At Teynsham in Kent two Gypsies, Elgani and Frederick Lover (sic), baptised their daughter with her mother’s name on 15th July 1759. In fact they were Lovells, and given the mother’s unusual first name, she may have been a Stanley before her union, since the name Algenny was popular amongst the Stanley tribe. The same couple baptised another daughter, Catherine, at Croydon St. John, Surrey, on 11th October 1761.
At the age of 19, on 11th January 1779, Algenny/Elgani Lovell married Elisha White at Mangotsfield St. James, in Gloucestershire. Elisha often used the alternate name of Cooper, and the couple’s first child, Robert, was baptised with this surname in Somerset, at Rode St. Lawrence, in 1780. A daughter, Lucretia, was baptised four years later at Camberwell, in Surrey, but with the surname White.

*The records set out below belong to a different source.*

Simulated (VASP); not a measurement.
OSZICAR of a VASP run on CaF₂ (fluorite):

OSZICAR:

In 1780, however, before the advent of little Lucretia, Algenny White appears in a removal record, where her name is listed as ‘Elganah, wife of Elisha, who has gone from her.’ Apprehended at Sparsholt, Southamptonshire, she was removed to Odstock, Wiltshire, on 29th September. In fact, Elisha, as Elijah White, together with several other ‘vagrants,’ had been apprehended in March 1780, so his absence from his little family had not been from choice. Nor was Algenny White alone, with her were Henry and Susannah (almost certainly Siberania) Cooper/White, Thomas and Elizabeth Miller and Mary Clark(e), wife of Robert, all removed to Odstock and all, presumably, related in one way or another.
Ten years pass before the couple again appear in a removal record of 1790, when they are travelling in a family group. Elisha is recorded here as a Cooper, with his wife Elkannah (sic) and their two children, together with Penelope Cooper, a widow, her six children and a Joseph and Charles Cooper. It is the middle of November and they are being moved from Bedminster, in Somerset, to Warminster, Wiltshire.
Whilst Charles Cooper, Penelope’s husband, had claimed settlement at Warminster, Penelope, and also Elisha’s wife, Algenny, claimed Bromley, in Kent, as home territory. And, since they were both Lovells before marriage, it is likely that they were related in some way. Penelope may have been an aunt or a cousin, having been born 18 years before Algenny, in 1741, and baptised as Panella Lovewell, the daughter of William and Mary. Is there another connection? Could Algenny’s husband, Elisha, be the son of the widowed Penelope? Certainly one son, Richard, who was born c1763, had already formed a union, and was probably the Richard White/Cooper who partnered Amelia/Melissa/Milly Stanley, with whom he had four children: Rhoda, named for her sister, Rebecca, Talenty and Onslow/Anslow. (After his wife’s death Richard wed her younger sister, Rhoda, and had two more offspring: Eleazer/Esau and Vashti.)
Penelope Cooper has herself made an appearance in the removal records of 1780, although not travelling with Elisha and Algenny at the time. Penelope’s name was rendered as Hengeletta (almost certainly a corruption of the pet form of Penelope used amongst the Gypsy population of Elepheletta), with her husband Charles, and two children, Ambrose, 2, who had been baptised on 1st March 1778 at Warminster, Wiltshire, son of Thos (sic) and Penelope, and Ciberina/Siberina, 20 weeks, who had been baptised at Rode St. Lawrence on 4th June 1780, when they were apprehended in Romsey, Hampshire and sent to Warminster on 27th October 1780. By 1780 Penelope was, of course, 39 years of age, and had probably been bearing children for some 20 years, including Richard and probably Elisha, possibly the Joseph and Charles mentioned in the 1790 removal record, as well as Sarah, baptised at Bentworth, Hampshire on 2nd February 1772; William, born c1774; Sophia, born c1776; Ambrose and Ciberina/Siberina. There would be one more known child – Trinetta, born c1782.
Algenny, wife of Elisha, was to make a final appearance in a removal record in December 1791, as Elgainey White, when she claims to be a widow, and is sent, with her two children, from Exeter, Devon, to Bromley, Kent – the place of birth not of her husband but, now that she is widowed, that of her own.